Hacker News new | ask | show | jobs
by lightcatcher 4692 days ago
> Tracking blank white objects — be it a piece of paper, or a big blank wall — is one of the hardest computer vision challenges around.

Most of what I know about computer vision comes from deep learning approaches, but tracking a white object doesn't seem like it should be too difficult. Is tracking a large white object actually "one of the hardest computer vision challenges", or is this just a garbage quote?

3 comments

Tracking within a plain white object is very hard. Plain coloured walls are featureless, so there's nothing for most algorithms to latch onto.

However, tracking a white object such as a piece of paper sitting on a contrasting desk is relatively easy. Especially if your algorithm is designed to handle such a case. You have the easily detectable corners and edges of the paper, and from that you can infer its transformation. You can also detect its soft deformation (such as bending or crumpling the paper) if your system is assuming a piece of paper as the model.

The way some tracking works is to use a corner detector to find "interesting" features. A naive tracking algorithm will then examine the spatial neighbourhood of each feature in the next frame in order to find out where it has moved to.

There are better feature representations (such as SIFT) which define a "feature" in an image in such a way as to be scale and rotation invariant (you can match the feature against scaled and transformed versions of itself). There are also much better ways to track across frames of video data.

Given that Meta has infrared and RGB stereo cameras it has a lot more information to work with. I hope they can make it work well under all situations, but I am skeptical.
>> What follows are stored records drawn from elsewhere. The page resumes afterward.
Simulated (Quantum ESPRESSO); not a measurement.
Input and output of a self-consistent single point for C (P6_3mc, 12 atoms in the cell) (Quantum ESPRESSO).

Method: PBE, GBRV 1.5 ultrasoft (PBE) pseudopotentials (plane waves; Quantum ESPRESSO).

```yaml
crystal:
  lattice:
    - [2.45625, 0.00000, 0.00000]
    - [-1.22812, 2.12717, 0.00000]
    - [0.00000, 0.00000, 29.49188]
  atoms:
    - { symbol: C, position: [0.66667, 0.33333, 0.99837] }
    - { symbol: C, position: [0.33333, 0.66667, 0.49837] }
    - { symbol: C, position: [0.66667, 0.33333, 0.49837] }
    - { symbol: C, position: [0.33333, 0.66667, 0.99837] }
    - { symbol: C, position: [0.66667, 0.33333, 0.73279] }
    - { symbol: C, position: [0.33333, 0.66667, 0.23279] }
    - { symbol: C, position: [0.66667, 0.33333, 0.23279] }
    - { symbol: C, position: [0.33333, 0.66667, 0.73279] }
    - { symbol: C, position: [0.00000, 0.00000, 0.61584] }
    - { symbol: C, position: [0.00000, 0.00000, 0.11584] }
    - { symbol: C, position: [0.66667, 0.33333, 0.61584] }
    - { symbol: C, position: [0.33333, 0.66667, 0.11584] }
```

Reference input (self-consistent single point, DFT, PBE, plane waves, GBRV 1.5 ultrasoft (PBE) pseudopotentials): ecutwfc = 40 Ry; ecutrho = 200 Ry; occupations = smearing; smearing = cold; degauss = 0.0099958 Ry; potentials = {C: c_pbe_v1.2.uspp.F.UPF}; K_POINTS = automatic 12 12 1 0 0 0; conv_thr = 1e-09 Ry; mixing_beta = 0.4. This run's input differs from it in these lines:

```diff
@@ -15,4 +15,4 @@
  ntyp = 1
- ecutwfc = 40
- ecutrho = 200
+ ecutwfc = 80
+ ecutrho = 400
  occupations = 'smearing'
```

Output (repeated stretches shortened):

Thank you for the explanation. I was mostly thinking about the case of tracking something like a piece of paper in front of a wooden desk.

I can see how tracking the scale and orientation of field of view filling single color objects would be difficult/impossible.

It doesn't seem like these worst case scenarios would come up much in real world use. It's fairly rare to encounter situations where one's entire field of view is filled with one (featureless) color. I would image that a wide field of view for the cameras would help greatly with this problem.

Without any texture it's practically impossible to locate and track any feature points on the wall. Most vision algorithms use "corners" (feature points) that can be matched/tracked.

A way to get around that is to use an infrared setup like the kinect to project a pattern onto object, but I'm pretty sure that wouldn't work if both the projector and the object are moving.

No, it works for moving projectors as long as the camera is moving as well.

http://www.youtube.com/watch?v=CSBDY0RuhS4 http://www.youtube.com/watch?v=Sw4RvwhQ73E

since you could assume that the projector is standing still and everything else is moving, the same should be true for the inverse and all points inbetween.

It depends - tracking a white piece of paper on a snowy backdrop is definitely a hard challenge ;)

But all in all, I wouldn't say it is. In undergrad the final project of my computer vision class was to track a soccer ball over video frames. White circular object against mostly green backdrop- fairly straightforward.

I'm pretty sure what Meron meant was getting the orientation of walls so that they can project stuff on top of them.